BlackSamorez / tensor_parallel

Automatically split your PyTorch models on multiple GPUs for training & inference
MIT License
619 stars 38 forks source link

why raised cuda error? #95

Closed YooSungHyun closed 1 year ago

YooSungHyun commented 1 year ago

i used tiiuae/falcon-40b

and want to doing full fine-tuning by lima instruction dataset

model = tp.tensor_parallel(model, sharded=True)

just use like this and i have 1) A100 80GB 2 and another server 2) A100 80GB 4 but when i running code on 1) device or 2) device raised error like this Model parameters were moved to incorrect devices, did call on model.cuda() or model.to(device)? If so, please avoid doing that

why?

BlackSamorez commented 1 year ago

This error is raised during forward pass when model parameters are found on a device they are not expected to be on. This usually happens when parameters are moved after making model tensor_parallel. Can you provide a little more code to specify how you deploy the model and what happens between model = tp.tensor_parallel(model, sharded=True) and model(...)?

YooSungHyun commented 1 year ago

this is my all train code.... i don't know why moving parameter to another device...😅

import copy
import logging
import os

import torch
import tensor_parallel as tp
import torch._dynamo
from datasets import load_dataset
from setproctitle import setproctitle
from transformers import AutoModelForCausalLM, AutoTokenizer, HfArgumentParser, Trainer
from transformers.trainer_utils import is_main_process

from arguments import DatasetsArguments, ModelArguments, MyTrainingArguments
from utils import DataCollatorForSupervisedDataset

torch._dynamo.config.verbose = True
UNUSED0 = ">>QUESTION<<"
UNUSED1 = ">>ANSWER<<"
IGNORE_INDEX = -100
os.environ["TORCHDYNAMO_DISABLE"] = "1"

def main(model_args: ModelArguments, dataset_args: DatasetsArguments, training_args: MyTrainingArguments):
    setproctitle(model_args.model_name_or_path + "/" + dataset_args.data_path + "/finetuning")
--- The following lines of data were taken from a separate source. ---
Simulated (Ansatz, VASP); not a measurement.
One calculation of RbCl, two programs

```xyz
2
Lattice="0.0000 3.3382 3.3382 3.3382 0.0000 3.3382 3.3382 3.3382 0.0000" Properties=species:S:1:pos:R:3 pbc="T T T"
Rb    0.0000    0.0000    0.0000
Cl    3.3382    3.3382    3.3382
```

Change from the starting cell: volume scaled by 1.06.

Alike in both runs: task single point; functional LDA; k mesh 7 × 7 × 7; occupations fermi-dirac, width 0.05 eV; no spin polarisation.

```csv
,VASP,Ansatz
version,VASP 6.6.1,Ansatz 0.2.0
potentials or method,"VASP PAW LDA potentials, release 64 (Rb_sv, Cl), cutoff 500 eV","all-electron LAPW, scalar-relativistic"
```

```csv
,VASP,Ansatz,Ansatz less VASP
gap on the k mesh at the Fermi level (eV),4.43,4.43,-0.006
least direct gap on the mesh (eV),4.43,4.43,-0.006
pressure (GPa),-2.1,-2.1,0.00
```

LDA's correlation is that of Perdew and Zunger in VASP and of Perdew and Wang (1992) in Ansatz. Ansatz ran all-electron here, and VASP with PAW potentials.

    tokenizer = AutoTokenizer.from_pretrained(
        model_args.model_name_or_path, model_max_length=model_args.max_length, use_fast=False
    )
    tokenizer.pad_token_id = tokenizer.pad_token_id or tokenizer.eos_token_id

    model = AutoModelForCausalLM.from_pretrained(
        model_args.model_name_or_path,
        low_cpu_mem_usage=True,
        use_cache=False,
        torch_dtype=torch.bfloat16,
        trust_remote_code=True,
        offload_state_dict=True,
    )
    model = tp.tensor_parallel(model, sharded=True)
    dataset = load_dataset(dataset_args.data_path, split="train")

    def preprocess(raw):
        # text = raw["prompt"].replace(USER, UNUSED0).replace(SYSTEM, UNUSED1) + raw['instruction'] + tokenizer.eos_token
        input_text = UNUSED0 + raw["conversations"][0] + tokenizer.eos_token + UNUSED1
        label_text = raw["conversations"][1] + tokenizer.eos_token
        total_text = input_text + label_text
        input_seq_token_len = len(tokenizer(input_text)["input_ids"])
        tokenized_text = tokenizer(total_text, return_token_type_ids=False, return_tensors="pt")
        raw["input_ids"] = tokenized_text["input_ids"][0]
        raw["attention_mask"] = tokenized_text["attention_mask"][0]

        labels_ids = copy.deepcopy(raw["input_ids"])
        labels_ids[:input_seq_token_len] = IGNORE_INDEX
        raw["labels"] = labels_ids
        return raw

    dataset = dataset.map(preprocess, remove_columns=dataset.column_names)
    dataset = dataset.filter(lambda x: len(x["input_ids"]) <= model_args.max_length)
    dataset.set_format("torch")

    data_collator = DataCollatorForSupervisedDataset(tokenizer=tokenizer)
    if training_args.local_rank == 0:
        import wandb

        wandb.init(
            project=training_args.wandb_project,
            entity=training_args.wandb_entity,
            name=training_args.wandb_name,
        )

    trainer = Trainer(
        model=model.cuda(),
        data_collator=data_collator,
        train_dataset=dataset,
        args=training_args,
    )
    trainer.train()
    with tp.save_tensor_parallel(model):
        trainer.save_model(training_args.output_dir)
        tokenizer.save_pretrained(training_args.output_dir)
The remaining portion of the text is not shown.